From our previous study, we know that calendar time spreads have positive vega.

Vega is one of the options Greeks use to inform us of how the trade will profit if implied volatility changes.

**Contents**

**Introduction**

When a trade has positive vega — we call this a long vega trade — it means that it should profit if implied volatility goes up, provided that volatility was the only thing that changed.

We say that it “should” because this is somewhat theoretical.

In reality, it may or may not, depending on many factors.

The profit is affected by the other Greeks, primarily Delta, which causes the profit and loss (P&L) to change as the price of the underlying moves.

Another Greek is Theta.

For calendars, theta is positive, meaning that a portion of the calendar value will increase daily (including non-trading days).

Another factor that affects the value of the calendar is how the implied volatility of the near-term option changes in relation to the far-term option.

This topic involves the amount of skew and contango, which we will not discuss today.

Regardless, some options traders would like to configure the amount of vega in their calendars, which is the topic of today’s discussion.

**Narrow The Time Spread**

The vega in the calendar is a function of the difference in vega between the long and short options.

If the trader wants to decrease the amount of vega in the calendar, the most readily available method is to decrease the time between the near and the far-term option.

When the two expirations are close to each other, their volatility differences usually will be less.

Hence, vega is less.

For example, here is a calendar with one week between the near-term short option and the far-term long option.

**Date:** April 16, 2024

**Price:** SPX @ 5062

Sell one contract May 3rd SPX 5060 put @ $69.25

Buy one contract May 10th SPX 5060 put @ $77.50

**Debit:** -$825

**Delta:** 0.15

**Theta:** 44.91

**Vega:** 81.91

**Vega/Theta**: 1.8

It has a vega of 82.

If we keep the near-term option the same but move the expiration of the far-term option closer to decrease the time gap between the expiration of the two options, we would have the following calendar:

**Date:** April 16, 2024

**Price:** SPX @ 5062

Sell one contract May 3rd SPX 5060 put @ $69.25

Buy one contract May 6 SPX 5060 put @ $71.20

**Debit:** -$195

**Delta:** 0.01

**Theta:** 27.57

**Vega:** 36.85

**Vega/Theta:** 1.3

The vega has now decreased to 36.85.

But we have also lost theta.

This is true because this calendar is smaller and narrower (as you can see by comparing the width of the expiration break-even points).

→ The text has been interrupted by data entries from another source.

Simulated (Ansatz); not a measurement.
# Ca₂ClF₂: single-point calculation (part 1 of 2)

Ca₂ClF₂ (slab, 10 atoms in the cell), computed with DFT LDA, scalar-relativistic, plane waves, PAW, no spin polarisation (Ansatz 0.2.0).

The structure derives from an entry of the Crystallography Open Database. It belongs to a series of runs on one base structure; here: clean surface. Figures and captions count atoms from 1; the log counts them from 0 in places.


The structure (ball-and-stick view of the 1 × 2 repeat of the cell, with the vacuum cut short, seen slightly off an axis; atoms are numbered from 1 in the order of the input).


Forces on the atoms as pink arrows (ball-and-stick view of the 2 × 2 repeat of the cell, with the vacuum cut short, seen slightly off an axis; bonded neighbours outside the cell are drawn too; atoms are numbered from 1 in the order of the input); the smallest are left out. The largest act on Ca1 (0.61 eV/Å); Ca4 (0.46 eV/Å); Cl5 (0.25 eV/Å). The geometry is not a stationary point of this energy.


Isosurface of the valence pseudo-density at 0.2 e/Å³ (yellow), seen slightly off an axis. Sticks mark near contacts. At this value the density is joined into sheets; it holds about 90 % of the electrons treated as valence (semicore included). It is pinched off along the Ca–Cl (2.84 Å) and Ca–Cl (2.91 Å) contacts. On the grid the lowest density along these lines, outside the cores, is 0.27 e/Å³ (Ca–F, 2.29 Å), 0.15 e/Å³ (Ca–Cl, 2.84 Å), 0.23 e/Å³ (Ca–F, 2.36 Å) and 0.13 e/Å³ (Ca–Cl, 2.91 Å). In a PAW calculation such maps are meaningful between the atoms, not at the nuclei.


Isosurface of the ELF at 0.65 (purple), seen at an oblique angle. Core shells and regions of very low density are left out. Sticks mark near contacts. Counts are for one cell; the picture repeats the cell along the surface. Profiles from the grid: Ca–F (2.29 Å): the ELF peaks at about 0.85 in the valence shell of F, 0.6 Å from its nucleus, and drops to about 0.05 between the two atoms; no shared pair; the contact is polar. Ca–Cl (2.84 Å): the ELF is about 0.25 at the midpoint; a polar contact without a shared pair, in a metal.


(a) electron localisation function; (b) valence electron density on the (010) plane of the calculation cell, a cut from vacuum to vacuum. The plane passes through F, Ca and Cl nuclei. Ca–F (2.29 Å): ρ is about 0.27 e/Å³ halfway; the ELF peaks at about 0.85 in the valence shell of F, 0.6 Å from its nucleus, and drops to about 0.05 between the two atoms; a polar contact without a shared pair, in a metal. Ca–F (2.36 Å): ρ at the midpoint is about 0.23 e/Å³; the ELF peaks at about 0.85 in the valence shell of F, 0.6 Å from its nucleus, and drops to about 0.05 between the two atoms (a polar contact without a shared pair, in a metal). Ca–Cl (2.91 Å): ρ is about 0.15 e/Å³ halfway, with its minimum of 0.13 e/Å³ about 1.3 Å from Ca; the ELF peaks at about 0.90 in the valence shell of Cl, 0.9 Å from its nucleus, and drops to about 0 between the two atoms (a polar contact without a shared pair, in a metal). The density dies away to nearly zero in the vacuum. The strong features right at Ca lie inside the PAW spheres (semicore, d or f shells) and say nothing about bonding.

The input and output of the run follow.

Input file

However, the loss in theta is not proportional to the loss in vega (as can be noted by the difference in the Vega/Theta ratio).

In other words, we can have two such narrow calendars like this:

**Date:** April 16, 2024

**Price:** SPX @ 5062

Sell two contract May 3rd SPX 5060 put @ $69.25

Buy two contract May 6 SPX 5060 put @ $71.20

**Debit:** -$390

And the Greeks would be cumulative.

**Delta:** 0.02

**Theta:** 55.13

**Vega:** 73.70

**Vega/Theta:** 1.3

We have just as much and even more theta than the wide calendar.

And yet, our cumulative vega is still less than our wide calendar.

**Reducing the DTE**

Another way to decrease the vega/theta ratio is to reduce the days to expiration.

Here, we have a calendar with only ten days till expiration for the short option.

The long option is still three days further than the short option.

**Date:** April 16, 2024

**Price:** SPX @ 5062

Sell one contract April 26 SPX 5060 put @ $55.60

Buy one contract April 29 SPX 5060 put @ $58.55

**Debit:** -$295

The Greeks, for one contract, are:

**Delta:** 0.02

**Theta:** 55.15

**Vega:** 46.81

Those Greeks enable us to calculate the Vega/Theta ratio to be 0.84, lower than any of the example calendars shown thus far.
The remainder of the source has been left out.